Finally, we do some real work! Again, I'm using these temporal terms like "first" and "finally", as if this were an imperative language. In this case those terms simple refer to the order in the code, when in fact the execution order is quite different and determined by necessity, not specification. This is the magic behind laziness - you can define functions and variables in whatever order suits you, but Haskell will only execute them as it needs the outputs. That means you can define unnecessarily complete data structures, even infinite lists, without having to come up with terminating logic, and Haskell will only actually construct those structures as required.

toEncPuzzle is complicated enough that I justified giving it an explicit type signature (toEncPuzzle:: [Int] -> [Char] -> [Int]) and its own set of where expressions. The function is the first (temporally) major step in finding the solution. First we encode the puzzle into a structure that we can then solve. For each column (right to left), we create the minimal list which contains all new letters, as well as any letters we've seen so far. That list is then converted using charMap into a list of coefficients that describe the (zero) polynomial in that column. For example, if our charMap was "ABCDE" and our column was "A+C+A=D", then we would produce the list [2,0,1,-1,0] because, ignoring carries, the column equation is 2A + 0B + 1C - 1D + 0E = 0.

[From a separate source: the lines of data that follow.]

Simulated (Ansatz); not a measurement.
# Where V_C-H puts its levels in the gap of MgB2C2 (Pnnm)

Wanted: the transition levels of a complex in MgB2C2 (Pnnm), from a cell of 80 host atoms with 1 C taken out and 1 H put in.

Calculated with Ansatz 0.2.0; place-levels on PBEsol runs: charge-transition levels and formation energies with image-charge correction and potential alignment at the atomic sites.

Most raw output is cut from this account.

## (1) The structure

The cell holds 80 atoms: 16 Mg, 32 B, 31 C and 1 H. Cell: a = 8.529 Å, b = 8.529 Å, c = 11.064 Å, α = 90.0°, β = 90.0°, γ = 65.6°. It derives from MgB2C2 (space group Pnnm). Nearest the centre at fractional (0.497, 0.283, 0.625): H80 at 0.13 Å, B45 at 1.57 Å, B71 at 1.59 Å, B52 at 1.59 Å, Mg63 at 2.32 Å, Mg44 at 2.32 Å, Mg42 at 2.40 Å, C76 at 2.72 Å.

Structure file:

oldChars is the section at the start of charMap with length equal to the minimal list we've compiled so far. newChars is the rest of charMap, filtered by the characters in the current column using intersect.

The whole toEncPuzzle function will be wrapped in a scanl so that each column is processed in turn. The acc and x arguments are the "accumulation" and "current" values provided by each iteration of scanl.

toCandidates :: [([Int], Int)] -> [Int] -> [([Int], Int)]
-- p : current puzzle column, prev : result from previous column
-- a : all, o : old, n : new, co : carry out, ci : carry in
toCandidates prev p  = [(a,co) | (o,ci)<-prev, n<-digitCombs numNew,
                                 let a = o++n, nub a == a,
                                 co<-[0..length rowsOfChars - 2], ci + dot a p == 10*co]
  where numNew = length p - (length . fst . head $ prev)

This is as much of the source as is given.